Follow-up to codex review of the immediate-title fixes:

- Use a dedicated title AbortController instead of `job.abortController`. The
  latter is also aborted by `completeJob` on *successful* completion, which
  cancelled any title slower than a short response. The title is now cancelled
  only on a real user Stop or when the stream is replaced; a completed-then-
  aborted title is discarded (no save, cache cleared) rather than persisted.
- Reset (not remove) the post-completion title query: `resetQueries` refetches
  the mounted observer with a fresh retry budget, whereas `removeQueries` left it
  stuck in its error state, so the promised post-completion cycle never ran.
- Run the job-replacement check before resolving `convoReady`, and on a replaced
  stream cancel/discard the stale title so a discarded prompt can't persist a title.

* 🧷 fix: Tighten title abort ordering and endpoint-level timing resolution

Follow-up to codex review:

- Abort the title controller before resolving `convoReady` on a stopped turn, so
  the title task can't resume and persist before the later abort.
- Cancel the title and unblock its waits on ANY send failure (not just user
  aborts): a preflight/quota failure before the run exists otherwise hangs
  `_waitForRun`, deferring client disposal until the 45s title timeout.
- Resolve `titleTiming` for custom endpoints via `getCustomEndpointConfig`
  (their config lives under `endpoints.custom[]`, not `endpoints[endpoint]`).
- Derive the startup `titleGenerationTiming` via `resolveTitleTiming` for the
  agents endpoint so an endpoint-level `final` (without `endpoints.all`) is honored
  client-side instead of defaulting to immediate and burning eager gen_title polls.

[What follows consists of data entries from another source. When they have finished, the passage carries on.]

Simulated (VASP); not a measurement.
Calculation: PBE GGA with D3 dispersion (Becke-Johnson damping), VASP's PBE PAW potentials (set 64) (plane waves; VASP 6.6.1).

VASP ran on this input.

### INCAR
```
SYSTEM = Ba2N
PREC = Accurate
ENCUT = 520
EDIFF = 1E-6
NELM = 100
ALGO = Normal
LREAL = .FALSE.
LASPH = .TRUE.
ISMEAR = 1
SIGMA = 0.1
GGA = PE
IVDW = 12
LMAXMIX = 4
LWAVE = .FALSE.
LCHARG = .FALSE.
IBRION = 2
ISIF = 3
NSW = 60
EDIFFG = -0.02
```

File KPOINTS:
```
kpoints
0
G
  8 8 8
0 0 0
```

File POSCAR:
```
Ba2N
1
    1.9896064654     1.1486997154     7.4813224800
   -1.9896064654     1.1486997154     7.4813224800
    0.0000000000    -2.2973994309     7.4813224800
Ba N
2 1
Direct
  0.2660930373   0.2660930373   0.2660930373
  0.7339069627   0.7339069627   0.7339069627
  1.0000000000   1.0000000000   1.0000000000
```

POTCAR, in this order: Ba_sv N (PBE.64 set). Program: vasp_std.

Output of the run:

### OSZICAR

* 🪢 fix: Per-agent title timing and safer abort/replacement handling

Follow-up to codex review:

- Resolve `titleTiming` from the agent's actual endpoint after initialization, so a
  per-endpoint `final` override on a custom/provider endpoint backing an (ephemeral)
  agent is honored instead of always using the `agents` endpoint's value.
- Don't preserve a locally-fetched title on a stopped (unfinished) turn: the server
  cancels and discards that title, so keeping it client-side would diverge from
  server state and leave the stopped chat titled until reload.
- On abort/replacement, only delete the cached title if it still holds THIS task's
  value — a replacement stream shares the `userId-conversationId` key and may have
  already cached its own valid title that must not be removed.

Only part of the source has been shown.